Goal
To enable ranking of section topics at the section level.
Definition
Section-level topic relevance is a score that measures to what extent a given section topic helps summarize and understand the content of a given section text in a Wikipedia article.
Proposal 1
Build on top of the article-level one, computed in a cross-wiki fashion as per T314863: [SPIKE] Section topics article-level relevance score's proposal and implemented as per T314863#8208535.
This requires a large adaptation of the current logic: we need machine-learned section alignments to compute the topic frequency across Wikis.
Caveats
The following points were raised by @matthiasmullie :
- Machine-learning section alignment might still not be good enough: it is quite realistic that some of the most relevant topics for a page already appear in the leading paragraph (and will continue to be discussed intensively in other sections, where we will no longer be able to pick up on them), and it is quite realistic that this would be true for many other wikis as well - so even if we manage to accurately align sections, we may still not be able to find the topic in any of the wikis (because in all/most of them, it was already linked only once, earlier in the page)
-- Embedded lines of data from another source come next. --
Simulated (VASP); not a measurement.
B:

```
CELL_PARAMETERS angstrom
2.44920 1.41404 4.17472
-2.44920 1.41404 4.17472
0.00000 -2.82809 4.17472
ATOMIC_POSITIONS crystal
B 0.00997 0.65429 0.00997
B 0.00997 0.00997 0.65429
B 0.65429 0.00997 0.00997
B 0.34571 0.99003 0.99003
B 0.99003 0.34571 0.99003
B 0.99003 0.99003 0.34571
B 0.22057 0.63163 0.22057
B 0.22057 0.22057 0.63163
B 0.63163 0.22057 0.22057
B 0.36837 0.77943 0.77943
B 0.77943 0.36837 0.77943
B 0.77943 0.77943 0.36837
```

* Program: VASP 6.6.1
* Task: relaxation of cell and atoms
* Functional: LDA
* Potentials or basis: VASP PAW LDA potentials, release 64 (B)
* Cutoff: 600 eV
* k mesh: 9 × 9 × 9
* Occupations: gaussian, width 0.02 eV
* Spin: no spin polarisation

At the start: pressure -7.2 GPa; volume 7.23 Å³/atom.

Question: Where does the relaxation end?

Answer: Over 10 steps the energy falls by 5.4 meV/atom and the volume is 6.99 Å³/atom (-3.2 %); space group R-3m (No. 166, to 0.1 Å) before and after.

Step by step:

- It’s also quite plausible that aligning sections only gets us that far. In wikis with fewer coverage/detail, we may not be able to find a matching section (because that content isn’t there, or just a minor snippet within a larger other section)
- If the above doesn’t work out, we’d have to start to figure out actual (re)occurrences of a topic within a full article. String matching likely won’t cut it, so some form of language processing may be needed - which is essentially what we intended to avoid in the first place by going with links-based topic identification.
Proposal 2
Compute the topic frequency within the same wiki, pretty much as we do with the IDF component.
This requires a small adaptation of the current logic.
Caveats
The score is potentially biased.
See the following discussion with @matthiasmullie:
a “topic” is extracted based on links, which (per wiki guidelines) only appear once. As such, I wonder how reliable the frequency (never more than 1, for any topic mentioned) is
Currently a given topic may appear more than once in a given page, due to links occurring in templates, typically infoboxes. This is something that we plan to filter as per T318092: [M] Exclude certain sections from having topics in the section topics pipeline, but we may want to revert this decision.
Are we sure the guideline is actually enforced on all Wikipedias? From my manual checks on en, fr, it, pt, and es it looks so, but is that something that we can reliably check?
I doubt whether it’s enforced, but it’s certainly recommended to minimize duplicate links, so we should expect far fewer links (an expectation of max of 1) than the amount of times the topic is actually present
Acceptance Criteria
- Evaluate the two solutions - document their viability and level of effort in this ticket
- Choose which solution to move forward with
and document that in T318324- already implemented as part of this spike - Figure out how to slice a meaningful sample to be used for multiple evaluations
Update
We agreed with Research to start with proposal 2 and evaluate on the sample.
We will split the check among team members to have more eyes on data.
Outcome
We opted for proposal 2.
The main reason is that TF-IDF is a baseline score, known to work effectively for relatively long texts. It won't be magic when sections are short anyway.
Proposal 1 builds on top of proposal 2 and requires a high effort with a likely low improvement.